Working with a young crew

Working with a young crew

I can still remember my first match. I was an Assistant Referee for a u10 game. Safe to say, I wasn't great. 

I specifically remember one moment in the match where as AR1, I was about 10 feet inside of the other half of the field from where I should've been. The coach, politely said "Why are you over here. You can't call Offside in our defensive half." I replied, not wanting to look like an idiot "I'm just getting ready" or something stupid like that. 

Making the decision to become a referee isn't easy. And I did it as a 40 year old man who played as a youth, coached for over 6 years and watched the game every chance I could! I thought I knew plenty to be a good referee. How wrong I was.

When my son started at 10 years old, he had me alongside him. We worked almost every game together. We were a team on and off the pitch. After the game, we could reflect on the game and deal with challenging decisions together. Had I not been there, I'm not sure he would've stuck with it for over 7 years. It can be intimidating to say the least. 

That is why I really go out of my way to make new youth referees feel as comfortable as possible and do everything I can to help them be the best they can be. Yesterday I worked with 2 young refs. One who started in the fall and one who was on his first day!!! Both of them did great.

Young Ava, who was in her first year, looked very professional on the pitch. I was very impressed. Her positioning could be improved especially on plays around the goal line, but otherwise, she will make a great ref. 

Johnny, who was only in his third match ever on his first day, was willing to listen and learn. That is critical! As expected his flag mechanics and foot positioning need the most coaching. Getting the 45 degree angle right on throw-ins, holding his flag straight up and being confident on Offside calls was his greatest opportunity for improvement. 

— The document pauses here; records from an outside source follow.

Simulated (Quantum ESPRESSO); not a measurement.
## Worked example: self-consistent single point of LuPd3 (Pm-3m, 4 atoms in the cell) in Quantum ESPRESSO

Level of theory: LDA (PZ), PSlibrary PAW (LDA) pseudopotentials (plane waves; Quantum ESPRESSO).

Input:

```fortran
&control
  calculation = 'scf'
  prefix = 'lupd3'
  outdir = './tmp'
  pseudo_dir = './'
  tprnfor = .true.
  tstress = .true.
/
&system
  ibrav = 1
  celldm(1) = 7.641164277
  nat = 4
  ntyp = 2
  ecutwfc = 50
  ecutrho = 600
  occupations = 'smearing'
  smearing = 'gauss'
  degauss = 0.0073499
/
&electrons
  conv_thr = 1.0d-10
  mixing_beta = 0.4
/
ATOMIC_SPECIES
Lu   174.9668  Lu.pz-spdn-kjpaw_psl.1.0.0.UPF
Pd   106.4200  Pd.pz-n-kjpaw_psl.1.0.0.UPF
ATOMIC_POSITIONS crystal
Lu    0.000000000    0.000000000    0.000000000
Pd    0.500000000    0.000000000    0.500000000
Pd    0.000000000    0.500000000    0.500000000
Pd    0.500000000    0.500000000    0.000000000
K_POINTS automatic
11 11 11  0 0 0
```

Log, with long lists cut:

When working with young refs, it's important to be positive and only give limited instruction. Giving them any more than one or two things will be overkill. Personally, I want us to be on the same page with eye contact and for flag mechanics to be tight. If we look good as a team, it will go a long way to making sure we have credibility on the pitch.

Starting anything new isn't easy. These two young teens have made a bold decision to get a job, become a referee and start earning money well before their peers. I hope their interaction with me was positive, gave them some confidence and encouraged them to stick with it for years to come.